The BRT transit mode Pam Browning supports for Silver Spring neighborhoods would have buses that emit exhaust directly along the trail, while running on a solid asphalt or concrete two lane roadway. Pam Browning asserts that running emission free light rail transit vehicles on grass tracks will devastate the trail in her own Chevy Chase neighborhood, while at the same time she advances buses running alongside more than 2 miles of the CCT as acceptable for Silver Spring neighborhoods.

The Greater Bethesda – Chevy Chase Coalition has every right to make its voice heard on behalf of its member neighborhood associations. But when the GBCCC tries to mask its local neighborhood interests by wrapping the “Save the Trail” banner around itself to appear as an environmental or trail user organization, and then Pam Browning speaks for them as though she knows what “overwhelmingly, trail users believe…”, then GBCCC deserves to be called out. Waving boxes of “Save the Trail” petition signatures that contain many very outdated signatures, gathered while presenting gross misinformation about the Purple Line plans, does not give GBCCC standing to speak for all of the many diverse trail users throughout the region. If politicians, decision makers, and reporters want to know what trail users want, then they need to do the hard work of listening to the many diverse organizations that represent them, including not only “Save the Trail” but also WABA, CCCT, MoBike, the Sierra Club and others.

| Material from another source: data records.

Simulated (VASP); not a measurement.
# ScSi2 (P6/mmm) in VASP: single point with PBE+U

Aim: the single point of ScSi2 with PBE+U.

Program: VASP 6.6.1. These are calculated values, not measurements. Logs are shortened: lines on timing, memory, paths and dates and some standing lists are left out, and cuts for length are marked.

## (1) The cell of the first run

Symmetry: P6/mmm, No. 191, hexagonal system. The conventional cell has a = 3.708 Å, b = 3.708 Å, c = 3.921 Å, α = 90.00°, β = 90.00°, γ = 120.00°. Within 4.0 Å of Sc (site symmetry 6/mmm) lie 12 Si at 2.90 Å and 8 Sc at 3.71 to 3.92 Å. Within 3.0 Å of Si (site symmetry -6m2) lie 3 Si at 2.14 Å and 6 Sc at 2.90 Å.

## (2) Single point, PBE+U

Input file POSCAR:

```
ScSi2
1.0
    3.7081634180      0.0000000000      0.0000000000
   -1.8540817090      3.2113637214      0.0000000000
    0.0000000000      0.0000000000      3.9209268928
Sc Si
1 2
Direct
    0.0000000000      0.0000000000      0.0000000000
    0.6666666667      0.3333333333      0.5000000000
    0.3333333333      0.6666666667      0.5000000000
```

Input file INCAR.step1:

2 Responses to “Save the Trail petition Part Six – locally owned”

  1. Lindemann says:

    This is a post that needs to be read by county and state decision-makers, just in case their enthusiam for LRT along the Capital Crescent right-of-way should ever waver. Much more fair and balanced than I would have written it, too.

  2. Ben Ross says:

    This is an excellent post. Here are a few more quotations that support your point:

    "…a victory for all of us. We are going to have a trail…
    …a mixed gravel trail-suitable for walking jogging and leisurely biking through the right-of-way."
    - Town of Chevy Chase's announcement of its 1/7/96 victory party

    "The new trail, put in by the County, is of crushed gravel which keeps bikers going slow enough to accomodate pedestrians."